In the Middle East, at least the cruel Israeli bombardment and blockading of Gaza has ceased.
Even on the world's “small” security crises - not small for people suffering from them - the Obama style of extending a hand of friendship to the clenched fist of adversaries is reaping rewards. Following the US decision to re-engage with Burma's military junta, Aung San Suu Kyi is again playing a more active political role in the search for a political settlement there. These things are connected.
In diplomacy, the distinction between words and action, aspiration and achievement, is subtle - too subtle for some. If well-chosen inspirational language (like Obama's highly symbolic and allusive speech in Cairo, directed to the Arab world) improves the climate of negotiation in long-standing angry disputes, this is an achievement in itself. I find the claim that Obama hasn't achieved anything yet in international peacemaking a caricature of reality. He has already achieved much, and he brings hope for more.

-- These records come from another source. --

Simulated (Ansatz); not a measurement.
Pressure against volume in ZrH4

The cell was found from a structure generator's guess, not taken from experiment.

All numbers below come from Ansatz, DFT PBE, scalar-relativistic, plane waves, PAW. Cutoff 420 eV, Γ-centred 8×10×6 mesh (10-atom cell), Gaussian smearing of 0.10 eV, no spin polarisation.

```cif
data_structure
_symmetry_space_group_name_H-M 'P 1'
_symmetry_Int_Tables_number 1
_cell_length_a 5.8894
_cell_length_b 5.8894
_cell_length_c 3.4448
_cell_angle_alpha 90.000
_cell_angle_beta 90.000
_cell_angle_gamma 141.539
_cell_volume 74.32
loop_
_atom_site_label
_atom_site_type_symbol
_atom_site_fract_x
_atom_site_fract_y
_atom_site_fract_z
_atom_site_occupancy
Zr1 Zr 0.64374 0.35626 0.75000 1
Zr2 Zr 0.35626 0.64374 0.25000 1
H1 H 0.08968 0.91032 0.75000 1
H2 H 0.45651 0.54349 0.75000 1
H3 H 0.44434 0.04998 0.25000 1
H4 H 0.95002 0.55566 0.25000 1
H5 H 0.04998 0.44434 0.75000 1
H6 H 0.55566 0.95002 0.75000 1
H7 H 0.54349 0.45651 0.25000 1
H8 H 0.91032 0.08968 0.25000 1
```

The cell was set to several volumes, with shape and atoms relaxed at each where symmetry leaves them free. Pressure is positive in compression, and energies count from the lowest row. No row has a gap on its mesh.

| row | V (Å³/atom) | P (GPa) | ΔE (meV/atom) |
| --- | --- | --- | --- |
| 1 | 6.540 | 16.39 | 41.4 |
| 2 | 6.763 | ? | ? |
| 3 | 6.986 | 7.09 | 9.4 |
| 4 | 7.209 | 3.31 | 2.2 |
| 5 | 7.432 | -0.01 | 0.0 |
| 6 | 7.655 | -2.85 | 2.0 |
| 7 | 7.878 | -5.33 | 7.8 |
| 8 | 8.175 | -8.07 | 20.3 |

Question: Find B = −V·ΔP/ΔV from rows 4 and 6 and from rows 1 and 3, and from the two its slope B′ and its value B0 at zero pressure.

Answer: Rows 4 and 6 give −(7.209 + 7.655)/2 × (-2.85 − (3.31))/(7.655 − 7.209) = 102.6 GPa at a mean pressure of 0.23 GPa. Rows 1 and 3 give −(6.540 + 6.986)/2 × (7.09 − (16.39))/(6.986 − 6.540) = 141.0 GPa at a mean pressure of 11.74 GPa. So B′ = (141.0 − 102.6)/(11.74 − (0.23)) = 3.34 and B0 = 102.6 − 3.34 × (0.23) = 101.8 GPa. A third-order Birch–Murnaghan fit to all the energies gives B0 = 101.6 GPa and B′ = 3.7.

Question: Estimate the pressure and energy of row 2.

At another level, what do Papal Encyclicals achieve? Does their moral guidance actually make anyone do anything? Yet no reasonable person could argue that Papal Encyclicals don't have impact. To exhort to good action, to speak a credible language of moral inspiration and hope to the world, is an achievement in itself. Thank goodness we have an American President who is prepared to do so - and to try to back up these aspirations with US assets, appropriately deployed.
Afghanistan remains my biggest problem with Obama. I grieve the pointless sacrifice of the lives of Afghanis and the intervention forces. I pray that Obama is preparing an honourable exit strategy, which will have to bring Taliban elements into government; that he will find a way through his Afghanistan dilemma, and quickly.